The brand’s commitment to the environment is brought to life via its new “Waste No More” campaign.

Fashion brand Eileen Fisher Waste No More Photo: Courtesy of Eileen Fisher

Fashion brand Eileen Fisher has always been a pioneer of sustainability in the clothing industry, but now, the company is doing more than taking responsibility for much of its fashion footprint. A new zero-waste initiative called “Waste No More” is merging architects with designers and ethics with business, creatively tied together with an oversized sustainable bow to bring more awareness to the importance of being more conscious of the massive environmental impact that the fashion industry continues to have on the planet.
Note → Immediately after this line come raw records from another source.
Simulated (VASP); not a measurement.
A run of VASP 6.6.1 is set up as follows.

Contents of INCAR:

Since 1984, Eileen Fisher has been creating garments made to sustain the test of time, along with a conscious effort to protect social and environmental rights by creating a  buy-back program that has collected more than one million garments in just 10 years to upcycle them into eco-preferred products. But for this brand, that has only been the beginning. The Waste No More initiative is threefold and includes a new campaign, a redesigned store, and a new exhibition in Milan launching in early April.

“Textiles and apparel have a huge environmental impact—and our industry’s current model is unsustainable,” says Fisher. “We’re using up natural resources faster than they can be renewed. We’re making more and more stuff. And after each season, we toss out the old and move onto what’s next. Where does this mountain of used and unsold clothes go?”

Fashion brand Eileen Fisher Waste No More

A mountain of waste.  Photo: Courtesy of Eileen Fisher

With Waste No More, the goal is making the planet better through the creation of fashion instead of continuing to deplete its resources. “We want to create an industry that actually helps restore the planet,” she says. “For us, it all starts with taking responsibility for what we make—and where it ends up. We believe the future is circular.”

The initiative will cater to just about everyone, from consumers to corporate offices and public spaces, where unusable scraps from produced clothing will be created into new garments, cushions, textiles, and even acoustic panels used in various spaces throughout the country. The idea behind the creation of these new materials is developing new technology that decreases the environmental impact overall, like a unique needle-punch felting technique that no longer requires water or dying, making it better for the planet, and, of course, recycling wasted materials and turning them into something instead of tossing them in the trash.

Fashion brand Eileen Fisher Waste No More

Turning recycled clothing into something else.  Photo: Courtesy of Eileen Fisher

Customers can go check out this concept from April 4 to 7 at Eileen Fisher’s Brooklyn store in New York City, which will showcase the Waste No More garments and interior products.

And finally, the Waste No More campaign will launch its new exhibition at Salone del Mobile 2019 at Rossana Orlandi in Milan, curated by Lidewij Edelkoort and Philip Fimmano. It will showcase various shade of white that were discovered during the groundbreaking process of which this concept was created.